12 years ago, I was the last musician to ever release an album on the old EMI.
It was the label of my dreams — and it took me 10 years to get signed by a major.

Three days after I saw my album in a shop for the first time, Universal bought EMI.

Shockingly, they kept Radiohead and The Beatles.
And I got dropped!

The next day.

And yet…

Tomorrow, my new song comes out.
It’s called “Fight for You” —
and it’s about fighting like hell for your creative life.

No one gets to tell you when you’re done.
And you’ve no idea the fucking power inside you —
to keep going when heaven and the fates are against you.

We come across many thresholds in life.
But before the journey begins, you don’t get to know:
Your ending is just the beginning.

Everything that is my story started that day.
And tomorrow, it continues.

Independent.
Ragtag.
Free.

And so — a reminder:
Keep fighting like hell for your dreams.

If you have one not yet started, remember:
While there is blood in your veins, there is time.

Do it reckless.
Do it rough.
Do it with zero support.
Do it laughed at.
Do it insecure.
Do it in success.
Do it in failure.
Do it realising you’ve transcended either.

But please:
Rough it out & get going!

Write the smallest thing you possibly can.
Let it haunt you a few days if it must.
But then — nudge it forward…
Set a spark to it…
Give it the chance to be.

And yes, as today’s video suggests —

Sometimes you’ll have to do it in a red jumpsuit,
googly-eyed goggles,
and with a pair of superheroes standing by your side!
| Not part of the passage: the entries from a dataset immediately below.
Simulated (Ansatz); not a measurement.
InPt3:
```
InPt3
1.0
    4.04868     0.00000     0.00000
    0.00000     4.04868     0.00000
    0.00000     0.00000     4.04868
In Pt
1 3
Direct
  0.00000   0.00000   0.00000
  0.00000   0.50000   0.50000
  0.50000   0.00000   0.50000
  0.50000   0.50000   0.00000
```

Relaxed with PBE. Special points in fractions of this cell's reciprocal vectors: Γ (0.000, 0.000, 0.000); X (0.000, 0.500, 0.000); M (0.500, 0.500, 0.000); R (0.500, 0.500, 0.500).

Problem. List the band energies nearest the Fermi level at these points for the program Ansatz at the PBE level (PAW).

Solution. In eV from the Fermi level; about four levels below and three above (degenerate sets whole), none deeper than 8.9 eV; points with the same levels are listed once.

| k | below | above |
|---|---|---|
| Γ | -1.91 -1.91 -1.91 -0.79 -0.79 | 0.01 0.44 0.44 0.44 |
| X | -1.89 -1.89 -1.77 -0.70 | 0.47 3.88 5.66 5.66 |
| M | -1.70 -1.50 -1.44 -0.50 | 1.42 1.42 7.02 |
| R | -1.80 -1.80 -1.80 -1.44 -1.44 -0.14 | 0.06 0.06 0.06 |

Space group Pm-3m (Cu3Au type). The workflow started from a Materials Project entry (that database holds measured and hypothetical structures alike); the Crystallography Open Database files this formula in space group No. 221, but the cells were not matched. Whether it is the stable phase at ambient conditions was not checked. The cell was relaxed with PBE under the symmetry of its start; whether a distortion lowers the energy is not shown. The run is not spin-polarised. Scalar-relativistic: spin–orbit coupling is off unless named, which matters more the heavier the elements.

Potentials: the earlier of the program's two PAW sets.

Here is the video for “Fight for You.”

If you’d like to support the project, please drop a comment — I’d love to hear from you!

Most of all, enjoy.

With love,
Jim

Click on the picture to watch:


FOR PAID SUBSCRIBERS:

Today marks a year and a half since I decided to stop wrestling with writer’s block — and start fighting for my musical life.

I’m celebrating with the release of the 6th song from the project: Fight for You.

Three thoughts hit me at once:

  • How is it halfway already?!

  • Am I in this project… or just keeping up with it?

  • Should I be aiming higher?

This week’s Substack is a reflection on why joy — not ambition — is leading me, the madcap zaniness of keeping up with a self-invented mission, and why “should” is the one word I’m learning to leave behind.

If you’re wrestling with doubt, ambition, or feeling like you’ve fallen behind — this one’s for you.

p.s I have been slack on my paid posts recently — today I get back on course. I am on a mission to give you all the best of me. For anyone considering upgrading: the money from Substack is going into the vinyl pressing of the record — step by step!

1/ Regarding the Question of Giving Up

It started in January 2024, sitting in Mahalla, confronting the question: Is my musical life over?

God, I felt tormented. What I didn’t realise at the time was why.

Because as an artist, you will be asked many times to give up.

Yes, it’s a rite of passage — even writers and artists with huge success face it.

But what I’ve realised is that you have to dissect the question:

Is it the world saying it to you? Or is it yourself?

Let’s say it plainly: most artists spend years and years developing their craft, feeling something burning out of them like spitfire, knowing they’re getting closer and closer to what they feel, inkle, and have staked their lives on discovering —

Only to be met with… the crickets of the internet.

At this point, it’s just you and the void.

As I sat there, peering in, I knew I’d come so far. I knew I had the evidence of a life lived.

But this was my own personal reckoning — at this stage, in this moment.

Because an artistic life is not linear.

Forgive me, but it’s a fucking roller coaster.

What I realised, sitting there in that reckoning, was this:

That I had to do it — for me.

It was okay if the prudent thing to do was to give up. I even knew I’d be okay — that it would be giving in.

Sometimes, when you reach a fork in the road, you know it’s okay… to just let go and walk forward with a blindfold.

I had already walked through this threshold many times in my life. What I never knew is that the gateway always changes face. Yes, you’ve gained knowledge from your earlier voyages — but the demon you meet there has powered up too.

I realise it now:

Your power, artistically, is commensurate with meeting that demon. That’s where the exchange takes place.

What you most feared becomes exactly where your strength begins.

But my god, you have to walk through that gateway first.

As Joseph Campbell wrote, “The cave you fear to enter holds the treasure you seek.”